The planned opening of Massachusetts’ largest casino resort, Encore Boston Harbor, is just six months away.
But at a time when the Massachusetts Gaming Commission should be setting a calendar for the final countdown, everything’s as messy as spilled chowder.
Under normal circumstances, the commission would be starting to run systems checks and drafting traffic management plans for the $2.6 billion resort, which is due to open in Everett, just outside Boston, the state’s largest population center.
But things in Massachusetts are far from normal.
Just last week, the state’s four gaming commissioners — the board has been one short since late September — were watching videos and PowerPoint presentations on the successful opening of MGM Springfield in August and getting an idea of the work that lies ahead for the Encore opening.
Meanwhile, commission attorneys were in Las Vegas negotiating with lawyers for Wynn Resorts Ltd. and Steve Wynn, trying to figure out how they can present an investigative report that is expected to show who at the company knew what and when about the allegations that Wynn harassed female employees.
At stake is whether Wynn Resorts can keep the gaming license it won in 2014. The company’s suitability is in question because no one disclosed a $7.5 million settlement payment to a Wynn employee when regulators were scrutinizing the company for licensing.

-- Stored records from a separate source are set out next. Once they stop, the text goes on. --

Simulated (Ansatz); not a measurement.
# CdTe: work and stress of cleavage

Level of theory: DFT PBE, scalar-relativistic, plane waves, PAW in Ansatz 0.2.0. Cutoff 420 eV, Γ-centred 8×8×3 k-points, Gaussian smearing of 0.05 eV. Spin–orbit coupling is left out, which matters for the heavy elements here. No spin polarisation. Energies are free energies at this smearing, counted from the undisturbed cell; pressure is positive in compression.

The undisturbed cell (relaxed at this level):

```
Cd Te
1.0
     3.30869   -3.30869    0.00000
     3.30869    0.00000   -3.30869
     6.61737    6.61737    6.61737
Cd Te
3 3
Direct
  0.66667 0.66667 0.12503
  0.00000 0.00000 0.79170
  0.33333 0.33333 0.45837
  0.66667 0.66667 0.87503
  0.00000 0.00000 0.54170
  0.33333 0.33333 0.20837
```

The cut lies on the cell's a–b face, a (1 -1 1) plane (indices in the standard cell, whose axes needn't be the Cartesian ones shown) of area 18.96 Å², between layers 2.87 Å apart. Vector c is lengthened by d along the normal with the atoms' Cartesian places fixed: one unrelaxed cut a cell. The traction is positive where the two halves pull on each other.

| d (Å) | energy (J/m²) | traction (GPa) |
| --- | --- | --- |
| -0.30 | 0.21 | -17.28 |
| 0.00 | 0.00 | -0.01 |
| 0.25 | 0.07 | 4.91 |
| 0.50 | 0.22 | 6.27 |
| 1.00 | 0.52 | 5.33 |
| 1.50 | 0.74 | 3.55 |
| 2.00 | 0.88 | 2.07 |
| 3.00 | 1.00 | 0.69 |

The investigation has been underway since January and has more to do with the nondisclosure of the settlement than the harassment allegations. Still, at this time, the people of Everett are in no mood to tolerate harassment.
When the commission gets around to conducting its adjudicatory hearing to consider whether Wynn Resorts is suitable to hold the license, it will happen not long after the community was rocked by sexual harassment allegations in its school district.
Everett’s school superintendent, Frederick Foresteire, was placed on paid administrative leave by the city’s school committee last week while being investigated in connection with multiple complaints of sexual harassment and discrimination by former employees.
How the prevailing attitudes in Everett will play into decisions reached by commissioners on whether Wynn should keep its license is the latest unknown in the saga that is closing in on being a year old.
The commission knows time is of the essence, so when Clark County District Judge Elizabeth Gonzalez, citing her busy court calendar, said her two best options for a hearing were Jan. 2-4 or Feb. 19, the commission’s attorneys jumped at the earlier dates. That means a bounce in billable hours this holiday season as the attorneys rush this week to prepare their legal strategies.
While the lawyers prepare, the company has provided a glimpse of what its game plan might look like when the commission hearing finally occurs: to distance itself from Steve Wynn with the strong presence of its new chairman, Phil Satre, and the entire board of directors, which now includes four women.
Satre said last week that he and CEO Matt Maddox would carry the ball when the time comes.
The bigger question is, with everything going on the way it is, when will the time come?